Beyond their very pointed arguments, Germany and Nicaragua had at least one thing in common at the April 8 and 9 hearings before the International Court of Justice (ICJ) in The Hague. In a document filed to the ICJ on March 1, Nicaragua accused Germany of "facilitating the commission of genocide" in Gaza by the Israeli army and asked the Court to order the suspension of its arms exports to Israel. But before getting to the facts, lawyers and diplomats on both sides of the courtroom's "great hall" claimed a special connection with the Israeli-Palestinian conflict and the war between Israel and Hamas.

At the opening of the arguments on Monday, Nicaragua's ambassador to the Netherlands, Carlos Argüello, recalled that his country has "been subject to intervention and military attacks for most of its existence and feels empathy for the Palestinian people." The diplomat and lawyer was referring in particular to US support for the Contras, an armed group fighting against the Sandinista government in Nicaragua in the 1980s.

"Our history is the reason why Israel’s security has been at the core of German foreign policy," said Tania von Uslar-Gleichen, Germany's chief diplomatic law expert, responding to Nicaragua on Tuesday. "Germany has learned from its past," she added, "a past includes the responsibility for one of the most horrific crimes in human history, the Holocaust. This explains one of the principles upon which our foreign policy with regard to all Middle East issues rests."

The day before, the Nicaraguan ambassador had responded preemptively to this argument. "The Israeli state, and particularly its present government, should not be confused and equated with the Jewish people," declared Argüello. He said he understood Germany's support for an appropriate response to the October 7, 2023, Hamas attack in southern Israel, which killed 1,170 people and led to the capture of 250 hostages. But "Germany seems not to be able to differentiate between self-defense and genocide," he added.
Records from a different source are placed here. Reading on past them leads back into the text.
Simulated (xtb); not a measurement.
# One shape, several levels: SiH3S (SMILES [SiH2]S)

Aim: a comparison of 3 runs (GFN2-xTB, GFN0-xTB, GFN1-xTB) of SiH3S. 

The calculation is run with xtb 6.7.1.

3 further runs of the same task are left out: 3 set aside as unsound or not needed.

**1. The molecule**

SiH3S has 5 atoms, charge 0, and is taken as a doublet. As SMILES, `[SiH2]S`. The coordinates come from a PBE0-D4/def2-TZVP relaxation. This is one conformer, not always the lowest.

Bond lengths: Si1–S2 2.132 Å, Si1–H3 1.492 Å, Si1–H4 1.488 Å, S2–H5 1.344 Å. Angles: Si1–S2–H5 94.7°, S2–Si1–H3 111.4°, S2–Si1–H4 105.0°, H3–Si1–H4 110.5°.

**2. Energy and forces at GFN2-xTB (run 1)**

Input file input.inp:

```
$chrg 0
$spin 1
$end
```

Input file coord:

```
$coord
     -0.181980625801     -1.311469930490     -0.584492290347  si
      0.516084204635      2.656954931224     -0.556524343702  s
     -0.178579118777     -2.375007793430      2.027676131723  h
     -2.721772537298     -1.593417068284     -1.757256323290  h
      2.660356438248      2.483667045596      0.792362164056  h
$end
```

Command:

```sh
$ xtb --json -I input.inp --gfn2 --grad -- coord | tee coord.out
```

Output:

"Germany is not legally responsible for the hell that has broken out in Gaza," said French lawyer Alain Pellet, arguing on behalf of Nicaragua. "Or rather, it is only responsible for its own failure to meet its own international obligations in relation to this appalling situation. And it is responsible insofar as its failures have made possible, or facilitated, the serious violations of fundamental norms of general international law committed against the Palestinian people, not only in the Gaza Strip but also in the occupied territories and in Israel itself." "No one is the owner of the genocide trademark," the lawyer continued, "and no state, neither Israel nor Germany, can free itself from the fundamental rules of international law."